Rain Gardens

Have you ever considered installing a rain garden on your property?  There may be funding sources to help you build one–join our Watershed Stewards group on Google to learn more.

A rain garden is a small depression filled with native plants which captures stormwater runoff.  The garden holds the water as it slowly infiltrates the substrate and recharges the groundwater underneath.

Did you know a rain garden can help coral reefs?  It does!  By trapping runoff and diverting it to our groundwater, we can reduce the sediment that has been flowing into the sea.  This sediment clouds the water for several days which can cause coral polyps to die.  In addition, runoff gathers whatever trash or chemicals they run through and can pollute our beautiful oceans.  Sometimes, these pollutants cause algal blooms and can make the water unsafe to swim in.  Fortunately, the earth helps filter some pollutants before stormwater captured in a rain garden reaches the groundwater.

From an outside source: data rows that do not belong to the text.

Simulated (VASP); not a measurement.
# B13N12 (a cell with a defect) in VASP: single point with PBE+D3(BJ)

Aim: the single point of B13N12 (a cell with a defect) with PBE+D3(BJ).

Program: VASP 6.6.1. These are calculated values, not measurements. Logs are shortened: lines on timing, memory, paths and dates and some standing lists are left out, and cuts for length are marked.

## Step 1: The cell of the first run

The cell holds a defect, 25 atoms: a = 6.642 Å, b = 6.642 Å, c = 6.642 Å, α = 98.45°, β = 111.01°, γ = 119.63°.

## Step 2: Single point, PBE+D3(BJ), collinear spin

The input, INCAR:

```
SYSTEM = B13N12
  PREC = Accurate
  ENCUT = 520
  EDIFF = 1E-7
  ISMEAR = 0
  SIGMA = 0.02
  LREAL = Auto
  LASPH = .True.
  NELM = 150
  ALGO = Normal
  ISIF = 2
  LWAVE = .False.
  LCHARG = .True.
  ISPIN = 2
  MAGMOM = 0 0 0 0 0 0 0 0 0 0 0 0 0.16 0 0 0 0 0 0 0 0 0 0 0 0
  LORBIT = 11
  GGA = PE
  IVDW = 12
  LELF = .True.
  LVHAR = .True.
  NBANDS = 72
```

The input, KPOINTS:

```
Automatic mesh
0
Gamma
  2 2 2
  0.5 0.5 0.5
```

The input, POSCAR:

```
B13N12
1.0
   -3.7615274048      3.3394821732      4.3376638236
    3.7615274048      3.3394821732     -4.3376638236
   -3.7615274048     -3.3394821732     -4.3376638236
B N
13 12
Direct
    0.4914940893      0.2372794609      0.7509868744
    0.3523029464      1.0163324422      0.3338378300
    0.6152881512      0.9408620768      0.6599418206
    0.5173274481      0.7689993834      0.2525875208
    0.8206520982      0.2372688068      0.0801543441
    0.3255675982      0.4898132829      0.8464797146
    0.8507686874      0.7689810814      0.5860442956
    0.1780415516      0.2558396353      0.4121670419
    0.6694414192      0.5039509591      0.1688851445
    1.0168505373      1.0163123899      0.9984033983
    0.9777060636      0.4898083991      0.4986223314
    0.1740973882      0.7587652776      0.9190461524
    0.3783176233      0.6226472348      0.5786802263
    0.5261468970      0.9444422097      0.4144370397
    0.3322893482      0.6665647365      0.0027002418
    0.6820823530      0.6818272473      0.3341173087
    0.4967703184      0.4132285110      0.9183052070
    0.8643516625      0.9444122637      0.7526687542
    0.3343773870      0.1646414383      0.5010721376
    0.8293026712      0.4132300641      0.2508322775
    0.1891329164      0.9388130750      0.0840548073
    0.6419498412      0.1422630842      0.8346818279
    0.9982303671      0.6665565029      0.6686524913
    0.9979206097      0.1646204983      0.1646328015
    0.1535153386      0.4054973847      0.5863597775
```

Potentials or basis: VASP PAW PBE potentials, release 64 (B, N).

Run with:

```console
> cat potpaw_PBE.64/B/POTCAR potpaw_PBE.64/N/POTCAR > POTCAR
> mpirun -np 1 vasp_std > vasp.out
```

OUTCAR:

Download this pdf to read about Rain Gardens and find ten easy steps to install one!
RC&D How To Rain Garden

By using native, hardy plants that can withstand both drought and temporary inundation, rain gardens are super easy to care for.

A rain garden installed at Pearl B. Larsen in 2010 with USDA NRCS and VI RC&D.

A rain garden installed at Pearl B. Larsen in 2010.

By capturing your stormwater runoff, rain gardens can reduce flooding and erosion on your and neighboring properties!

Another nice rain garden in St. Croix

A nice rain garden in St. Croix

Best of all–rain gardens beautify your property!!